Revenue (in constant currency) rose across most Seek’s segments, which are:

  • ANZ — job advertising services in Australia and New Zealand (+6%)
  • Seek Asia — job advertising services in six countries across South East Asia and South Korea (+17%)
  • Brasil Online — candidate services and job advertising in Brazil (-1.3%)
  • OCC — job advertising services in Mexico (+19%)
  • Platform support — a portfolio of investments (Jora, Certsy and JobAdder) that relate to the core Seek operating platform (+31%)

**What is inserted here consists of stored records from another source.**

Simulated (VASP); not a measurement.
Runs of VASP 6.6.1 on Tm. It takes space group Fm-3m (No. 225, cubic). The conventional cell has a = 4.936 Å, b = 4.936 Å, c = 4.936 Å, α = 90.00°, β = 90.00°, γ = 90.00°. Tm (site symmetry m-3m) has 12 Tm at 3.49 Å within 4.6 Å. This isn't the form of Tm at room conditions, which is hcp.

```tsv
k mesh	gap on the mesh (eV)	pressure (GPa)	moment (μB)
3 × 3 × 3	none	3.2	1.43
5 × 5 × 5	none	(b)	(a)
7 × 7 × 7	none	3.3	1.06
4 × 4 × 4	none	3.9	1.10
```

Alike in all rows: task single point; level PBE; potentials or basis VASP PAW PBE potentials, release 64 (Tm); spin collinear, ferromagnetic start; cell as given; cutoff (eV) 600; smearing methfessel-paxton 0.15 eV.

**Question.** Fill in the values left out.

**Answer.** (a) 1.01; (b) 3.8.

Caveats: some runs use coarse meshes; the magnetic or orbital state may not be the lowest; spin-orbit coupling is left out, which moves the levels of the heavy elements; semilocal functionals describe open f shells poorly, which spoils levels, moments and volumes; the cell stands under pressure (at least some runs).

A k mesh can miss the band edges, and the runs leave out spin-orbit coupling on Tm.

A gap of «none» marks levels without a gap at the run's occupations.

Seek’s segments also include portfolio investments and the Seek growth fund comprising investment in high-growth businesses across three themes: education, HR SaaS and contingent labour. The contingent labour investments include Jobandtalent and Sidekicker which both achieved strong year-on-year revenue growth but with growth rates slowing during H2 2023 due to weaker labour markets .

*Adjust net profit after tax, which represents net profit after tax excluding significant items and the Seek Growth Fund. The company deconsolidated the fund on 19 December 2022. Seek recognized a one-off gain of AUD 840 million (USD 555.8 million) on the deconsolidation.

Guidance

Seek forecast full-year 2024 revenue of between approximately AUD 1.18 billion (USD 764.9 million) to AUD 1.26 billion (USD 816.8 million).

It also forecast EBITDA of between AUD 520 million (USD 337.1 million) and AUD 560 (USD 363.0 million). In addition, the company forecast net profit after tax of approximately AUD 220 million (USD 142.6 million) to AUD 260 million (USD 168.5 million).

“Economists are generally forecasting lower levels of economic activity in the markets in which we operate, whilst acknowledging the potential for volatility,” Narev said.

“Our FY24 guidance is based on our best current estimates, though any degree of precision is difficult,” he continued. “In ANZ, we currently expect higher unemployment and a corresponding decline in job ad volumes. In Asia, we expect changes in unemployment to be mixed across the region, leading to similar levels of aggregate paid ad volumes as FY23. Whilst conditions are easing, labour markets remain tight relative to historic benchmarks, so we expect wage growth to persist. That will support ongoing yield growth.”

Share price

Shares in Seek closed down 4.27% to AUD 24.66 (USD 15.99) on Tuesday in Australia; they were 5.73% below their 52-week high.